Most years, almost all water in the river that stretches 1,450 miles (2,333 kilometers) through five western U.S. states is diverted for agricultural, municipal and industrial purposes in the two countries, before it reaches the channel’s mouth in Mexico, according to the Pacific Institute, an Oakland, California-based nonprofit research group.
“We’ve been working for more than 15 years to get water back in the river,” Michael Cohen, a Pacific Institute senior associate, said in the statement. The agreement “is a huge step forward for the embattled Colorado River delta.”
The “Minute 319” pact signed today amends a 1944 water treaty between the U.S. and Mexico involving the Colorado, Tijuana and Rio Grande rivers that included agriculture, fishing and navigation interests, according to the Pacific Institute.
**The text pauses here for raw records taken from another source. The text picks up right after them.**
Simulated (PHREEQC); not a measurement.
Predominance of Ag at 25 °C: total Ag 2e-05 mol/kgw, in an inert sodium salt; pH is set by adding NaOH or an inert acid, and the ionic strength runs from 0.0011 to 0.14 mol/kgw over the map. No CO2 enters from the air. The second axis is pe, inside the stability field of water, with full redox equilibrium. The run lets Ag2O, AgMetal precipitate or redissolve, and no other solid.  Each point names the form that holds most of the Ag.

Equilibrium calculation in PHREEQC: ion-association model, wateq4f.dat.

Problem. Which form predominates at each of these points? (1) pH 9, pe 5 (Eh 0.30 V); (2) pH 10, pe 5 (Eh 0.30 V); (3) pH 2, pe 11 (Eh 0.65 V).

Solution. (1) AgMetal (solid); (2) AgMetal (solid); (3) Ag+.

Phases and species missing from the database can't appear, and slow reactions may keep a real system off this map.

U.S. Interior Secretary Ken Salazar’s 2010 visit to Mexico to complete the Minute 318 water agreement led to the current deal, according to a government statement. The first of the so- called Minutes, which cover land-use and water issues between the two countries, was in 1922.
“What we’re doing now in the Colorado River basin provides an international model for how to resolve water issues,” Salazar said today on a conference call. “Together we can ensure to the best of our ability that economies will continue to grow on both sides of the border.”